This milestone comes as Nigeria secures a series of financial commitments from the World Bank through new multilateral loans.

The latest data from the Central Bank of Nigeria (CBN) reveals that the reserves now stand at $33.58 billion as of June 19, 2024. This marks a substantial recovery from the end of March 2024, when the reserves peaked at $33.83 billion before entering a period of decline.

The rise in FX reserves follows three months of notable fluctuations, which saw the reserves plummet to a low of $32.11 billion on April 19, 2024, raising concerns about the nation’s financial stability. In response, the central bank Governor addressed the issue at the IMF Spring meeting in April.

Since then, a steady and consistent upward trajectory has been observed, coinciding with a period of exchange rate stability. This month, the official exchange rate has averaged N1,481/$1, fluctuating within a narrow band of plus or minus 0.06%.

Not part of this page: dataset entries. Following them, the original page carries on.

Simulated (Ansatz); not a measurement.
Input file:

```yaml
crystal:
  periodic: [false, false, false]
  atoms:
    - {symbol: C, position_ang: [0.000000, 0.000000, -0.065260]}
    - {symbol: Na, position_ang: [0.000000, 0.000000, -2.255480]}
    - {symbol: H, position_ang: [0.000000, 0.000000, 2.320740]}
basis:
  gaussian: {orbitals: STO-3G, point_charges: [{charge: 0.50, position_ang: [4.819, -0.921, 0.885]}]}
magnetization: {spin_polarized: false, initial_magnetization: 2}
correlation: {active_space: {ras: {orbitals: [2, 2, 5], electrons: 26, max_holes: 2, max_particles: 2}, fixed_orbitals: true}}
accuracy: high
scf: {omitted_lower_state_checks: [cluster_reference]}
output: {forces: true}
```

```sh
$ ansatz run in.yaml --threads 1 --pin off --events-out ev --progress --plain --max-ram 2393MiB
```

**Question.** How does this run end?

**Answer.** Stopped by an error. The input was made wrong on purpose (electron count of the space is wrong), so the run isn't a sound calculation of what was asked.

According to CBN data, forex reserves have risen by 5%, or $1.47 billion, in the last two months, climbing from $32.11 billion on April 19, 2024, to $33.58 billion by June 19, 2024. This growth represents a significant boost for the country’s external reserves, as the CBN continues to implement policies that attract forex liquidity.

Critics, however, will note the improved liquidity position, considering the myriad of policies implemented by the central bank over the past year and several promises of potential forex inflow from foreign portfolio investors. Improved liquidity in forex turnover has been observed, with the average turnover for June to date at $199 million daily compared to $168 million in the same period in May. Total forex turnover in June is now $2.1 billion, spanning 11 days of trading.

The Monetary Policy Committee (MPC) recently urged the CBN to focus on boosting external reserves. The Monetary Policy Communique from its 295th meeting noted:

“The Committee also noted the marginal increase in the external reserve balance between March and April 2024 and urged the Bank to sustain its focus on accretion to reserves.”

To ensure a steady flow of foreign exchange into the country, the CBN plans to double diaspora remittance inflows this year.

Additionally, Afrexim Bank recently disbursed $925 million, another tranche of the $3.3 billion crude oil-backed loan agreement with the NNPC from last year. This brings the total payment for the facility to $3.175 billion, aiming to stabilize the forex market amid severe volatility.

Moreover, the World Bank has approved $2.25 billion in loans to Nigeria to bolster economic stability and support vulnerable populations. This financial injection is designed to provide immediate financial and technical support for Nigeria’s urgent economic stabilization efforts.